Specification 4: In that the applicant did on or about 1 December 1982,
wrongfully communicate to a senior airman a threat to injure a staff
sergeant by placing LSD in his coffee.
Pleas: To all Specifications and Charges: Not Guilty
Findings: Specifications 1, 2, 3, 6, and 7 of Charge I - Guilty;
Specifications 4 and 5 of Charge I - Motion for a finding of not guilty
granted by the Military Judge; Specifications 1, 2, and 3 of Charge II -
Not Guilty; Specification 4 and Charge II - Guilty.
The applicant was sentenced to a bad conduct discharge, confinement at hard
labor for eight months, a forfeiture of $191.20 of pay for six months, and
a reduction in grade from airman first class to airman basic.
The sentence was adjudged on 31 January 1983.
Only so much of the sentence as provided for a bad conduct discharge,
confinement at hard labor for six months, forfeiture of $191.00 and
reduction to airman basic was approved.
On 1 February 1984, the applicant was discharged with a bad conduct
discharge in the grade of airman basic, under the provisions of General
Court-Martial Order Number 3. She served 3 years, 7 months, and 13 days of
total active duty service. Dates of time lost during that period were 2
December 1982 through 23 June 1983.
Pursuant to the Board's request, the Federal Bureau of Investigation,
Clarksburg, West Virginia, provided an arrest record which is at Exhibit C.
_________________________________________________________________
AIR FORCE EVALUATION:
AFLSA/JAJM recommended denial indicating the application is without merit.
Under 10 United States Code (USC) 1552(f), which amended the basic
corrections board legislation, the Air Force Board for Correction of
Military Record’s (AFBCMR’s) ability to correct records related to courts-
martial is limited. Specifically, section 1552(f)(1) permits the
correction of a record to reflect actions taken by reviewing authorities
under the UCMJ. Additionally, section 1552(f)(2) permits the correction of
records related to action on the sentence of a court-martial for the
purpose of clemency. Apart from these two limited exceptions, the effect
of section 1552(f) is that the AFBCMR is without authority to reverse, set
aside, or otherwise expunge a court-martial conviction that occurred on or
after 5 May 1950 (the effective date of the UCMJ).
The applicant contends that she was a scapegoat for a supply sting
operation and the court martial documents indicate that an OSI operative
was working with her in Supply. The operative observed her steal items
from the stock and then bought stolen items from her, which may have
encouraged her to steal items she would not have stolen on her own.
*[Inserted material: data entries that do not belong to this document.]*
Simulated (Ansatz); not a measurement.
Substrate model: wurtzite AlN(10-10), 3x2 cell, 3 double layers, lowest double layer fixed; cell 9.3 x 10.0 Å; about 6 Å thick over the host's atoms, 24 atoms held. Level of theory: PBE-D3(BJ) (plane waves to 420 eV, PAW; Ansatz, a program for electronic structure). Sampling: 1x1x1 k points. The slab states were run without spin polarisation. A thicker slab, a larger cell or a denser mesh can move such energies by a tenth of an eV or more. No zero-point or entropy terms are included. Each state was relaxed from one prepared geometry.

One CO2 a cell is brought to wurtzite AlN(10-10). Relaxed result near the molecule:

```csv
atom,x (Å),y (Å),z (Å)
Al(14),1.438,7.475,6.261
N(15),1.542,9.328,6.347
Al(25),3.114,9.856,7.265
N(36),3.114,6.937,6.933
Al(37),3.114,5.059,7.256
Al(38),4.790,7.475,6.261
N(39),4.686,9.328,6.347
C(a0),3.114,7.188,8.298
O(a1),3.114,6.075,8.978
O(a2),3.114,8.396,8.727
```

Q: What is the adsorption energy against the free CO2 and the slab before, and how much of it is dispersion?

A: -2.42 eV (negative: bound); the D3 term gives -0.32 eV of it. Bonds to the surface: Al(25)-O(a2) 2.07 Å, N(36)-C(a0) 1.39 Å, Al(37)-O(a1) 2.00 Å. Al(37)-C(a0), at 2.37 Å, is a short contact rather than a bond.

However, she was found guilty of stealing the items and did not state, at
the time, that she was coerced or otherwise forced to steal the items on
her own initiative. The evidence also showed that she threatened to place
LSD in her supervisor’s coffee. The overwhelming evidence indicates the
applicant was in fact guilty of the charges for which she was found guilty
and that she was not a scapegoat or otherwise entrapped into committing the
offenses. The entrapment issues the applicant raises before the BCMR today
were fully explored before the members, who were convinced beyond a
reasonable doubt that she stole military property of the United States as
alleged. The members were not convinced that she had solicited another to
commit murder and three specifications of communicated two of the three
threats as charged and acquitted her of those allegations. The members
clearly rejected her arguments, as did the appellate courts.
There is no basis for upgrading the applicant’s discharge. The
appropriateness of the applicant’s sentence, within the prescribed limits,
is a matter within the discretion of the court-martial and may be mitigated
by the convening authority or within the course of the appellate review
process. The applicant had the assistance of counsel in presenting
extenuating and mitigating matters in their most favorable light to the
court and the convening authority. These matters were considered in review
of the discharge. The applicant was thus afforded all rights granted by
statute and regulation.
Further, the applicant’s punitive discharge accurately reflects the
character of her service in that the applicant did not serve her enlistment
honorably. Larceny from the Government and communicating a threat to
another military member are dishonorable acts. The maximum punishment
authorized for the offenses for which the applicant was convicted was a
dishonorable discharge, confinement for 10 years, total forfeitures, and
reduction to airman basic. The sentence was well within the legal limits
and was a fitting punishment for the offenses committed. The sentence was
appropriate for the offenses. The requested relief, an upgrade in
discharge characterization, is inappropriate given the seriousness of the
applicant’s crimes.
The applicant has identified no error or injustice related to her
prosecution or the sentence. Because the applicant presents insufficient
evidence to warrant upgrading the discharge, she does not demonstrate an
equitable basis for relief, and her application is untimely.
The evaluation is at Exhibit D.
_________________________________________________________________
APPLICANT'S REVIEW OF AIR FORCE EVALUATION:
On 9 September 2005, a copy of the Air Force evaluation was forwarded to
the applicant for review and response within 30 days (Exhibit E). As of
this date, no response has been received by this office.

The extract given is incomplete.